When driving in Skagafjörður fjord in the North Region of Iceland you can't help but be impressed by a huge rock or an island towering majestically in the middle of the fjord. The rock is visible from the Ring Road as you approach Vamahlíð coming from the mountain pass Vatnsskarð between Húnavatnssýsla and Skagafjörður. Geologically the island, Drangey, is a remnant of an old volcano and mostly made of volcanic tuff. Of course, to the Icelanders this geological explanation of the island's origins was somewhat dull, so, they came up with another explanation: Two night-prowling trolls were crossing the fjord with their cow in tow. They were rather slow in their movement and were caught in the early morning sunlight. It is, of course, common knowledge that the Sun turns trolls into stones. Man, woman, and cow turned into stones on the spot. The cow turned into Drangey island; the woman became Kerling (Old Hag) which is the stack south of Drangey, and a stack north of the island Drangey became Karl (Man). Unfortunately, some centuries ago the man collapsed and disappeared into the ocean as a large earthquake shook Skagafjörður some centuries ago.

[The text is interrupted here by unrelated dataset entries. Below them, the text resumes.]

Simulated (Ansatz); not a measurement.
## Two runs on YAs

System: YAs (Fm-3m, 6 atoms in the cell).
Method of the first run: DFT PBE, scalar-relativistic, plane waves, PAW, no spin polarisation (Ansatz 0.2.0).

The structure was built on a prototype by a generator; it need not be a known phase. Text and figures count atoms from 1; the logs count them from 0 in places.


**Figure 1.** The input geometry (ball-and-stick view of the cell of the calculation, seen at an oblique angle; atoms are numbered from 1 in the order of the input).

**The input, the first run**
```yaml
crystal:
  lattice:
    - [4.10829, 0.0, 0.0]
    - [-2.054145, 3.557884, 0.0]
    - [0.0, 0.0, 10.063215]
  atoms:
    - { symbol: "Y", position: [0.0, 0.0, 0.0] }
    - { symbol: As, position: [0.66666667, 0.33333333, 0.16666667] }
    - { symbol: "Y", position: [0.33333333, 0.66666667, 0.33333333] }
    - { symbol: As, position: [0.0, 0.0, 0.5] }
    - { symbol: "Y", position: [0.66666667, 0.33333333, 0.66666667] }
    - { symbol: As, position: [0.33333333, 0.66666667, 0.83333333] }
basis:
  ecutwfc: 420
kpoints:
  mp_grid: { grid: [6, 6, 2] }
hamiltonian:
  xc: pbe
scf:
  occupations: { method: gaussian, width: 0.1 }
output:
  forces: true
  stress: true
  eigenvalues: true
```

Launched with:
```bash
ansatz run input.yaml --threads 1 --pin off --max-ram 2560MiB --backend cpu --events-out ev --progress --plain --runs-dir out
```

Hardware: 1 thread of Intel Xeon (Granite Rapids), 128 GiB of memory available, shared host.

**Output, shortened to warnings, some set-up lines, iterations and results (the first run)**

A place where the outlaw and famous Icelandic bad boy Grettir Ásmundarson found sanctuary
Drangey is first mentioned in the Icelandic Saga Grettis Saga. The island is the place where Grettir found refuge after being outlawed. Grettir is considered to be the strongest man ever to bear the title Icelander. Also, he was as mean-tempered, grumpy, and ill-spirited as they come. He was also a miserable and unlucky person, so when he experienced a lack of trouble, he could rest assure that misfortune would find him. From early childhood, he was in trouble and continued to search for and create problems for himself and others throughout his whole life. After being outlawed he survived in Drangey for three years until he was slain in a dramatic sequence of events.
A steep path to the top
Drangey is a mass of tuff, flat on the top, rising almost 200 meters out of the ocean. The cliffs serve as nesting sites for around a million seabirds, among them a Puffin colony. Throughout the centuries the locals have visited the cliffs for egg collection and bird netting. There is only one trail leading to the top. It is quite steep and not for the faint of heart or those who have some fear of height or have acrophobia. For those who are interested, there are tours to Drangey during the summer from the farm in the town of Sauðárkrókur. You can also visit Grettislaug, the hot pool some 30 Kilometers north of Sauðárkrókur. There you can relax and also camp at Reykir.